It’s always a pleasure to watch someone do something exceptionally well, so this French documentary provides a real treat when it shows John McEnroe in his prime, technical brilliance and famed belligerence both in full flow. But director Julien Faraut isn’t interested in traditional sports analysis, eschewing more than a cursory mention of McEnroe’s rise through the tennis ranks or his career after the 1984 French Open final against Ivan Lendl that caps this film. Instead, he concentrates on the nature of tennis and the relationship between camera and subject: a more philosophical approach than you might expect and one that is occasionally wearisome.
Armed with a wealth of footage from tennis documentarian Gil de Kermadec, Faraut demonstrates McEnroe’s evident dislike of being filmed (he tries to have cameras removed from the court and threatens a sound recordist), looks at the nature of his game and examines the relationship between sport and cinema. He touches on some fascinating questions about McEnroe’s strategic use of temper. In a contemporary interview, McEnroe claims that his outbursts were more the result of demanding perfection in those around him than bad sportsmanship per se.
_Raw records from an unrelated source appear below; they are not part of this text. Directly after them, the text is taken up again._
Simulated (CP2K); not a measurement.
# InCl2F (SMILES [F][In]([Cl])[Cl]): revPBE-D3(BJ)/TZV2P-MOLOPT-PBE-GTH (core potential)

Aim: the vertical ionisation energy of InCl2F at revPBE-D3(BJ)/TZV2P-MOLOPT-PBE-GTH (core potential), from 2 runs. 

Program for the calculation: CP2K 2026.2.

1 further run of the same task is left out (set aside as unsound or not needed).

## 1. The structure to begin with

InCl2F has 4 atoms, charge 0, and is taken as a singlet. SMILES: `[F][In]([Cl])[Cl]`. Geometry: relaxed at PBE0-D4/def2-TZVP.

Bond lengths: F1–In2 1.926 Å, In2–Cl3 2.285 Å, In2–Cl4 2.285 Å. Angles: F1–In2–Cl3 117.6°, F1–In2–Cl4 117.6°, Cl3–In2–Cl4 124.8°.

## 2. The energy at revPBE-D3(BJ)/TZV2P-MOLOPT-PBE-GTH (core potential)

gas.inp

Generally, however, this doc is more about the implications of putting sport on film (it opens with Jean-Luc Godard’s quote that ‘Cinema lies. Sport doesn’t’) than it is about John McEnroe as a player, and it often ventures into the self-consciously obscure. The voiceover from actor Mathieu Amalric verges on soporific, in contrast with Faraut’s flamboyant and sometimes distracting stylistic flourishes. Still, there are enough moments of revelation here to hold your attention.